This can be done. The Global Cooling Watch report UNEP released today sets out a Sustainable Cooling Pathway: leaning on passive and nature-based cooling, on low-energy cooling like fans, on energy efficiency, and on fast action to phase down climate-warming refrigerants. This pathway could cut cooling emissions by 64 per cent by 2050 while providing cooling access for three billion people and up to US$43 trillion in electricity and infrastructure savings

The passive, nature-based and low-energy solutions in the Sustainable Cooling Pathway underpin the Beat the Heat implementation drive. They can deliver nearly two-thirds of the potential cooling emissions reduction by 2050. They are affordable and scalable. Most importantly, they are local.

Through Beat the Heat, we will support cities and regions to deliver on the pathway by assessing heat risks, figuring out where to increase green covers or cool roofs and integrating these solutions into urban planning. We will support them to expand nature-based and passive cooling in cities and buildings. To use public procurement to shift markets towards efficient, low-global warming potential cooling technologies. And to bridge gaps in planning, finance and delivery of heat resilience and cooling.

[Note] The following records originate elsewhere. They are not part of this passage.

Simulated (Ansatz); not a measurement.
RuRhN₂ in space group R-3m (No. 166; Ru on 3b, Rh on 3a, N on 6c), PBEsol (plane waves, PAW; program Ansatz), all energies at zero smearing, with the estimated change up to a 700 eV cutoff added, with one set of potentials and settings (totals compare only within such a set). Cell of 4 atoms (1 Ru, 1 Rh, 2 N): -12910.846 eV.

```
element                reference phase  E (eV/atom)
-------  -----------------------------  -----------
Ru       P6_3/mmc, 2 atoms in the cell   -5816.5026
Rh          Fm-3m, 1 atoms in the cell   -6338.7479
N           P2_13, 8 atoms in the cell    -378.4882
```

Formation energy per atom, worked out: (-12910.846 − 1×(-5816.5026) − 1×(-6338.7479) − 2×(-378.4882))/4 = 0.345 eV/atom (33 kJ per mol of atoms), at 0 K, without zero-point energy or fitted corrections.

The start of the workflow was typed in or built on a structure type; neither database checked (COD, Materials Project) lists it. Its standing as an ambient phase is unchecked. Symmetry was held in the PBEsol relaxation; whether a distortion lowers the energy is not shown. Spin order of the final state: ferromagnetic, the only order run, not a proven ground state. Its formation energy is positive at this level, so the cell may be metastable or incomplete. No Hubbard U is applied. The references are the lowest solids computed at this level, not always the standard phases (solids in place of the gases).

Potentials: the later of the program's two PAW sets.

UNEP has the experience to help get the job done at a local level. With backing from Switzerland, Denmark and ClimateWorks Foundation, the UNEP-led Cool Coalition is supporting cities and states to assess heat risks, plan cooling solutions, create green urban environments and more. The approach is so effective that India is redesigning its US$1.5 billion national disaster mitigation fund to allocate finance for passive cooling.

The UNEP-led Cool Coalition will also provide institutional anchoring, visibility, reporting and implementation mechanisms for Beat the Heat. Report back at the Cooling Ministerial every year. Support 100 cities from the Global South to carry out heat assessments and identify cooling solutions. And support these cities to move from emergency response to long-term planning, integrating heat resilience into urban design, building codes and public infrastructure

Friends,

Let us recognize that cooling from sustainable air-conditioning and refrigeration to every tree in our cities is essential infrastructure, alongside water, energy, and sanitation. Let us follow the Sustainable Cooling Pathway. Deliver on the Global Cooling Pledge. And beat the heat, together.